Boyhood Blues
This novel on the thrills of growing up is powered by a heavy dose of male hormones and foolishness
BETWEEN THE COVERS It is a story of three B-school buddies whom we first encounter riding a decrepit scooter in the middle of the night. The book goes on to recount their adventures—and misadventures.
Acountry’s literature, not surprisingly, often resembles the macrocosm in more ways than one. If India’s democracy, for example, can be described as “vibrant, noisy and colourful”, so, too, can its fiction industry. And, like the macrocosm, the Indian fiction industry also has its own Rajya Sabha and Lok Sabha. The former is peopled by the likes of Amitav Ghosh and Jhumpa Lahiri, but the popularity and clout, of course, belongs to the members of the literary Lok Sabha—people like Chetan Bhagat, Amish Tripathi and Anuja Chauhan. Now Amitav Ghosh and Jhumpa Lahiri, like the good Dr Manmohan Singh or Arun Jaitley, are all very well, but the thing is they will never ever win a popular election. The Chetan Bhagats, on the other hand, are the ruling Mulayam Singhs and Jayalalithaas of the literary world, simply because they are the ones who resonate with the voting/buying public. Vipul Mittra is a recent entrant to this literary Lok Sabha. His The Dream Chasers is the story of three B-school buddies, Viraat, Sandy and Karan, whom we first encounter riding a decrepit scooter in the middle of the night, clad only in dirty, perforated chaddis, on their way to Omi’s dhaaba for a dinner of leathery parathas. The book goes on to recount their adventures—and misadventures—propelled by a mix of male hormones, foolishness, dope, angst and a common adoration of the gorgeous Mallika Mattoo.

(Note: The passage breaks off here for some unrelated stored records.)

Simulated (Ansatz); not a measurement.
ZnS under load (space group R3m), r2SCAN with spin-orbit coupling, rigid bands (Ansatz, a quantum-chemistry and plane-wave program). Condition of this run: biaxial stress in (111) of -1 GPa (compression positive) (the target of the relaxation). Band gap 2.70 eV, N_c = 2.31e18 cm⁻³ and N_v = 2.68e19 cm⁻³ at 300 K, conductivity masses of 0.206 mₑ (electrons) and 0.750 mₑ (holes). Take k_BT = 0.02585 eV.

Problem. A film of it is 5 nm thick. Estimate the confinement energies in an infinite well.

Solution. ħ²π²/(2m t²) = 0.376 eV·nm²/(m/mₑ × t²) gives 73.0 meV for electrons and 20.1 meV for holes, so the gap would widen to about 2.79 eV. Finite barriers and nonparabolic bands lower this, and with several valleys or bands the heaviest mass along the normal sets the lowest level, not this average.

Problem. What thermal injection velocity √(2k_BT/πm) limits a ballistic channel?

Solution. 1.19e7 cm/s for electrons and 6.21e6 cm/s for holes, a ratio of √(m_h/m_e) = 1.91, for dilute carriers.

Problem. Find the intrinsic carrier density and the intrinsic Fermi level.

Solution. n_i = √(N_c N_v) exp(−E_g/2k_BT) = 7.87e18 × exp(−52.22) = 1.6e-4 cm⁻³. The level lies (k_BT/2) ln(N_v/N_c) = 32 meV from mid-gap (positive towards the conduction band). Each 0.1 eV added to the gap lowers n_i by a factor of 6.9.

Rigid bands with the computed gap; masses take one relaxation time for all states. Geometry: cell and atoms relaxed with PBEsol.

This could have been the recipe for a wonderful comingof- age novel, but you realise pretty early on that it’s not going to be that. There are no real insights into that acheful, yet magical, stage of life which the book sets out to explore, none of the bittersweetness of transition. Instead, what we get is a dreary preoccupation with breasts and bras, whether in situ, or hanging on clotheslines, interspersed with low- altitude humour and scatological observations of things like third- class railway lavatories and assorted dermatological afflictions. The plot is too predictable, the characters too unformed, the style too adolescent. It is a book, ultimately, for 17-year-old males. It will, no doubt, get easily elected to the boisterous Lok Sabha of Indian fiction.